Victim at the IRS
When is a gesture more than gesture? When is a compliment more than a compliment? If you don't know what I am on about I am on about sexual harassment in the work place, an emotive subject because something innocent can be misconstrued and wreck lives in the process yet at the same time persistent sexual aggression is equally destructive. "Hostile Advances" is a movie which is about sexual harassment and is based on the true story of Kerry Ellison who found herself harassed by a work colleague and let down by a system afraid of the grey area between what is and what isn't harassment. Now it has to be said that "Hostile Advances" is told from the perspective of Kerry Ellison and it makes it clear from her perspective that there was no grey area as it makes out the colleague as obsessed, evil and controlling turning it at times into a bit of a stalker movie. But at the same time it also highlights the difficulties and complexities of sexual harassment cases as well as a system which constantly let down the victim.

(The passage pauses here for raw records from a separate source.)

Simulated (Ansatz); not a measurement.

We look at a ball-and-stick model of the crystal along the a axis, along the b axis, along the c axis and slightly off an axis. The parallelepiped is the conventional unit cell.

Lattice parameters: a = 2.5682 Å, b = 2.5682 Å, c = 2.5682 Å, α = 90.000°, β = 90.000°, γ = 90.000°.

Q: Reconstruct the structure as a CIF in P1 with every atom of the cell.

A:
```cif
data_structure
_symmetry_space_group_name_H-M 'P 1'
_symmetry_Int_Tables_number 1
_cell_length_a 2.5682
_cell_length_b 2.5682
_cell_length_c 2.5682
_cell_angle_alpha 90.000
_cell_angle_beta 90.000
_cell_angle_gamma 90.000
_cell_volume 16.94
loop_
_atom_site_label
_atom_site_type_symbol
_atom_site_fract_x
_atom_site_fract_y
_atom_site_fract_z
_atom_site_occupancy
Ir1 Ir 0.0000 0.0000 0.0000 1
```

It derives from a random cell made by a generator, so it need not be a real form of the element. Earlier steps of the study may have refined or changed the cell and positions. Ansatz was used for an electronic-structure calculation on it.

Life was good for Kerry Ellison (Rena Sofer), she enjoyed her job at the IRS and was well on the way to a promotion, that is until work colleague Jack Gilcrest (Victor Garber - Sleepless in Seattle) starts to take a liking to her, persistently asking her out and not taking no for an answer. Made to fill threatened Kerry tries to deal with the situation and goes to her boss about Jake's constantly creepy behaviour. It seems it is all over when Jake is transferred but then he returns and it all starts again and with the system letting her down she takes the brave step to take the IRS to court over Jake's behaviour but is met with plenty of archaic chauvinism within the legal system.
"Hostile Advances" is an interesting and at times entertaining movie, I say entertaining because Ellison's story has certainly been adapted to work as a drama. The whole opening has a thriller style as we watch Kerry being stalked by a man in leather gloves and as things play out there are some big dramatic moments, her car not starting which makes her panic as well as a big scene at the flying club where she goes when it gets too much. These things may have happened, I don't know Ellison's story to say, but they are certainly played out for dramatic effect. They along with the rest of the movie are also solely played out from Kerry's perspective with Jake shown as controlling and obsessed rather than someone who was just slightly flirtatious. Again that may be the case but it feels like Jake's level of obsession has been ramped up to make him scary and verging on the psychotic.
But the thing is that whilst it feels to me that "Hostile Advances" has been written to be entertainingly dramatic it still gets across a lot of points. We see how things a man does totally innocently can make things uncomfortable for a woman in the work place. But more significantly we understand that at the time it was incredibly difficult for a woman to press through a claim for sexual harassment as the system was afraid of the grey areas and was still chauvinistic in attitude. As a man it opens your eyes to the difficulties a woman faces, how things can be misconstrued and by having Jake portrayed as almost being psychotic makes sure there is no grey area. But it also does a good job of showing that it never ends, there will always be those who takes sides.
The only thing which lets "Hostile Advances" down is that it has various problems common amongst made for TV movies. Things such as cliche dialogue, thin characters and ordinary camera work makes it grounded in the average at best group but the strength of the story thankfully keeps it there.
What this all boils down to is that "Hostile Advances: The Kerry Ellison Story" is both an interesting and entertaining drama based on the true story of Kerry Ellison, told from her perspective. It manages to keep you engaged in the drama whilst opening your eyes to the difficulties surrounding sexual harassment cases and the grey area which frightens off people.